Officials at Nalcor Energy remain confident that electricity from Muskrat Falls will be transmitted over the new Labrador-Island Link "at varying levels" next year, despite serious and strongly worded warnings from an expert consultant.
In a statement, Nalcor CEO Stan Marshall said a plan to energize the line — which will bring electricity from the Muskrat Falls generating station to Newfoundland's Avalon Peninsula — in 2020, "remains our current schedule."
But a consulting firm hired by the province's Public Utilities Board to monitor progress on the project is casting serious doubt on that plan.
The Liberty Consulting Group of Lebanon, Pa., has been providing quarterly monitoring reports to the PUB on the transition to operations at Muskrat, and says vibration and jamming issues with what are called synchronous condensers and problems with complex computer software could mean even more delays.
Persistent, long-standing problems
Liberty's Nov. 15 report is blunt, and rather scathing:
"For a project whose schedule should be approaching completion, the persistence of long-standing problems, the emergence of new ones, and a continuing lack of work completion are troubling," the report's summary states.
For a project whose schedule should be approaching completion, the persistence of long-standing problems, the emergence of new ones, and a continuing lack of work completion are troubling. - Liberty Consulting Group
Nalcor hopes to generate power from the first of four turbines at Muskrat as early as January.
But it's now unlikely that power will be transmitted to Newfoundland any time soon.
The Liberty report says the new link, which will connect Muskrat to Newfoundland's power grid, will "fail to enter service this winter."

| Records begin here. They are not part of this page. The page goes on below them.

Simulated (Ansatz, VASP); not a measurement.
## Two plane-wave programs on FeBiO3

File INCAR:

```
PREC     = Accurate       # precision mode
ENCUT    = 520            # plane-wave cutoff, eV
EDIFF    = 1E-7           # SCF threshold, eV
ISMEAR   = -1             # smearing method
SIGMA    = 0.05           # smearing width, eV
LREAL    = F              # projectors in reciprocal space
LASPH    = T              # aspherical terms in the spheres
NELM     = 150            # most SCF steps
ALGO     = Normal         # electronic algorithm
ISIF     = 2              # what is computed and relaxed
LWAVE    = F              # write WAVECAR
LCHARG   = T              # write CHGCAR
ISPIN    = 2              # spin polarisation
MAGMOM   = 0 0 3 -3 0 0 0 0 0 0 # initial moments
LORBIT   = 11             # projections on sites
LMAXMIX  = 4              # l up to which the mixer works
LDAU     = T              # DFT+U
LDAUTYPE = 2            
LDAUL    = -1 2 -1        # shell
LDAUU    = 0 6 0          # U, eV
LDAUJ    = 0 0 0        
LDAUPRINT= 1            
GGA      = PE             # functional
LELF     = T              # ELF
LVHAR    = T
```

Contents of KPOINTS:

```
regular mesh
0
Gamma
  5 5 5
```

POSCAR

What's more, its operation in the winter of 2021 "is now becoming less certain."
At issue is a contract with General Electric for the development of what's called control and protection software to operate the link. The company has missed deadlines to deliver the software, and Liberty's report details a "large number of software problems" that must be corrected.
GE has committed to delivering a new version sometime in December, with testing to begin in January.
But Liberty's experts are skeptical.
"Even if that optimism proves well founded, subsequent LIL commissioning will delay reliable operation to some point past this coming winter. Continued optimism about dates that have continually slipped for long periods needs more of a foundation than management has provided to us," the report states.
And the software is not the only issue that could further hobble a publicly funded project that is already billions over budget and years behind schedule.
And they're raising concerns with Liberty experts about whether the link will be reliable, even when it is in operation.
An ongoing need for Holyrood as a backup
"A number of transmission technical concerns continue to remain open, leaving uncertain whether, even after operation of the LIL, contingencies on the transmission system will require substantial Avalon Peninsula generation to remain available to avoid underfrequency load shedding and rolling outages."
In simple terms, that sentence is saying the oil-fired generating station at Holyrood, which is supposed to be decommissioned once Muskrat is completed, may be required longer than expected in order to avoid unexpected blackouts.
Liberty cited recently discovered problems with three synchronous condensers at the elaborate switching station at Soldiers Pond. These condensers are critical to the power system, but one unit has vibration issues, while the other two units won't rotate at all.
Liberty says Nalcor management is "not prepared to rule out the risk that major work and extended delay may occur."
Liberty says the cause of the condenser problems "remain uncertain," and potential fixes "have only conceptual solutions identified."
"Should these issues continue into next June, they may prevent or significantly restrict power flows over the LIL during commissioning, and could have an impact on the power flows during the 2020/2021 winter," the report states.
Liberty is also at odds with Nalcor over access to oversight reports prepared by two independent consultants, which are monitoring the work of General Electric.
Nalcor has refused to provide written copies of these reports to Liberty, and "the continued lack of full transparency on these reports as schedules lengthen is concerning," Liberty states.
But Nalcor says it's unable to share written copies of the reports because its contractual agreements with General Electric prohibit it.
However, Nalcor said it provides Liberty and the PUB with "an overview and description of the information and areas of concern raised by and outlined" in the reports.
"We will continue to provide Liberty with information regarding the issues on LIL while maintaining compliance with our legal obligations,"' the Nalcor statement reads.